Deficiencies in reasoning abilities in the areas of proportionality, probability, and correlational reasoning can be successfully addressed with classroom intervention (Vass, Schiller, Nappi,  2000).


The following literature review is from the paper Zieffler, A. (2006), A Longitudinal Investigation of the Development of College Students’ Reasoning About Bivariate Data During an Introductory Statistics Course, unpublished Ph.D. dissertation, University of Minnesota., pages 11-23.

Findings from the Field of Psychology

Peoples’ prior beliefs about the relationship between two variables have a great deal of influence on their judgments of the covariation between those variables (e.g., Alloy & Tabachnik, 1984; Crocker, 1982; Jennings, Amabile & Ross, 1982; Kuhn, Amsel, & O’Loughlin, 1988; Kuhn, Garcia-Mila, Zohar,& Andersen, 1995; Nisbett & Ross, 1980; Peterson, 1980; Smedslund, 1963; Snyder,1981; Snyder & Swann, 1978; Trolier & Hamilton, 1986; Ward & Jenkins, 1965; Wason& Johnson-Laird, 1972)

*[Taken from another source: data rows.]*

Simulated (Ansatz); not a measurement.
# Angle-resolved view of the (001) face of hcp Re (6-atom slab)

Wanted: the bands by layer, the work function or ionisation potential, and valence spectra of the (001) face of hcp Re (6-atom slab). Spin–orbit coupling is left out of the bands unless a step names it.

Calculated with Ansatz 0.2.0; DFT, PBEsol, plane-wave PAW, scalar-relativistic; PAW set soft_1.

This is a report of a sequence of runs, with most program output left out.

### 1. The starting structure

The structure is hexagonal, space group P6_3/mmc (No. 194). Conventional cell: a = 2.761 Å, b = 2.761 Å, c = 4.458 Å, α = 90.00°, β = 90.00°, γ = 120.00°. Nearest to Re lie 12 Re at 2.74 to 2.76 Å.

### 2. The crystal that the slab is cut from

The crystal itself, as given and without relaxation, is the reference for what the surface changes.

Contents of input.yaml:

This finding is related to another major finding from the field of psychology, that of illusory correlation. Chapman (1967) more specifically defined illusory correlation as a perceived correlation between two events that “(a) are not correlated, or (b) are correlated to a lesser extent than reported, or (c) are correlated in the opposite direction from that which is reported (p. 151).” The finding of illusory correlation has been very consistent in the psychological literature (e.g., Chapman & Chapman, 1967, 1969; Crocker, 1981, Fiedler, 1991; Hamilton & Gifford, 1976; Hamilton & Rose, 1980; Haslam & McGarty, 1994; McGahan, Flynn, Williamson & McDougal, 1997; McGahan, McDougal,Williamson, & Pryor, 2000; McGarty, Haslam, Turner, & Oakes, 1993; Mullen &Johnson, 1990; Yates, McGahan, & Williamson, 2000).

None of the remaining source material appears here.